It is a safe bet that most of your ancestors spent most of their daylight hours working to find enough food and shelter to get by. Some of your forebears might have been idle and over-fed priests or potentates of some long-forgotten kingdom. Others might perhaps have stumbled into some uninhabited temperate ecosystem rich in food that didn’t run away or fight back.
But most of your ancestors, most of the time, struggled to keep body and soul together.
Consider, however, the amazing productivity of the modern farm and factory. Just a few per cent of the population produce our food, and just a few per cent more could run the machines that would produce more clothes and tools than our ancestors would know what to do with.
With food and basic needs taken care of, the rest of us are in “services.” We are newspaper columnists, lawyers, barbers, car detailers, yoga instructors, real estate agents, consultants, marketing experts, video game testers, policy analysts and so on.
Famous British economist John Maynard Keynes predicted in 1930 that by now everyone would be working a 15-hour week.
A few people are working this little by choice, but not many. And there has been an increase in leisure time for many people in recent decades. When I was a kid, we considered it normal that my father would work five days a week plus half of Saturday. This is less common now. Most advanced countries also have more holidays than they used to.
But most people still work 40-hour weeks. Some statistics even show that in the United States the average weekly hours worked has gone up in the last 30 years.
Part of this is a choice people make to have more toys and bigger houses. It takes money to produce those extra snowmobiles, big-screen televisions and extra rooms that you seldom use.

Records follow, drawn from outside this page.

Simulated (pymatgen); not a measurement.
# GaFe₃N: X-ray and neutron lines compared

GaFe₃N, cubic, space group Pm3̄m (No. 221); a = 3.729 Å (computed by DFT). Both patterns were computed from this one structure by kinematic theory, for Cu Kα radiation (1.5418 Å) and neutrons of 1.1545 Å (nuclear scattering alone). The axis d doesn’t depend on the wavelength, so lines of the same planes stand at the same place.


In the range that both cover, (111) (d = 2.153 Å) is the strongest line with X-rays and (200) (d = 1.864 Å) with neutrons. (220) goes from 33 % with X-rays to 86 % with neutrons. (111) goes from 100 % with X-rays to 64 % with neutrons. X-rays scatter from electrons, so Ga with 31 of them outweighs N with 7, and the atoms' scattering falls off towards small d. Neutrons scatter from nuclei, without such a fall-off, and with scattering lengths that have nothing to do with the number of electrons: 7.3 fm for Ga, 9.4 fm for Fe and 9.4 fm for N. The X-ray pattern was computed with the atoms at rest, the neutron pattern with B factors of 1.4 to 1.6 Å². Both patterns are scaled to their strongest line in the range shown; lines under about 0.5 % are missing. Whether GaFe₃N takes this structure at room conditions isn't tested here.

But a professor from the London School of Economics has a more insidious theory. David Graeber has recently written an article entitled “On the Phenomenon of Bullshit Jobs.” He claims that “huge swathes of people, in Europe and North America in particular, spend their entire working lives performing tasks they secretly believe do not really need to be performed.”
It is one thing to think that someone else’s job is a worthless waste of time. But Graeber is right to point out that more than a few people think this about significant chunks of their own jobs.
It brings back a few painful memories from my work experience, both in government and the private sector. When I worked at the Department of Foreign Affairs in the 1990s, some diplomats were talking about striking or working to rule (to protest how much lower our salaries were than government economists or sociologists, in case you were wondering). A friend of mine was against the idea, saying that he was worried that the powers-that-be would find out how little they noticed we weren’t working any more.
A corporate efficiency expert once told me about a major corporation that laid off 10 per cent of the white-collar staff at headquarters. No one in the field, and definitely no customers, even noticed. Yet the people who were laid off all had busy calendars and often worked overtime. What does this say about the value of the work they did before they were laid off?
Of course, some people enjoy the idea of having tricked “the man” into paying them 40 hours of money for much less work. They still have to go into work, however. It can’t be good for the soul in the long run to think so little of the work one does.
Assuming you don’t aspire to having a bullshit job, there are a few questions you can ask yourself.
First, did you make something beautiful that made other people happy? Musicians and artists often get paid much less than corporate bullshit jobs, but I suspect many of them find their work deeply satisfying.
Second, if you are not fortunate enough to delight others with your talents, did someone else at least find your work worth paying for? A pizza delivery guy or a professional dog walker does an honest service that the customer is willing to exchange cash for. That’s more rewarding than being paid big bucks to reformat the PowerPoint presentations at corporate headquarters.
I don’t know whether Keynes was right that we could get by on 15 hour weeks. But I think I’ll use his theory to justify taking an extra week of vacation next year.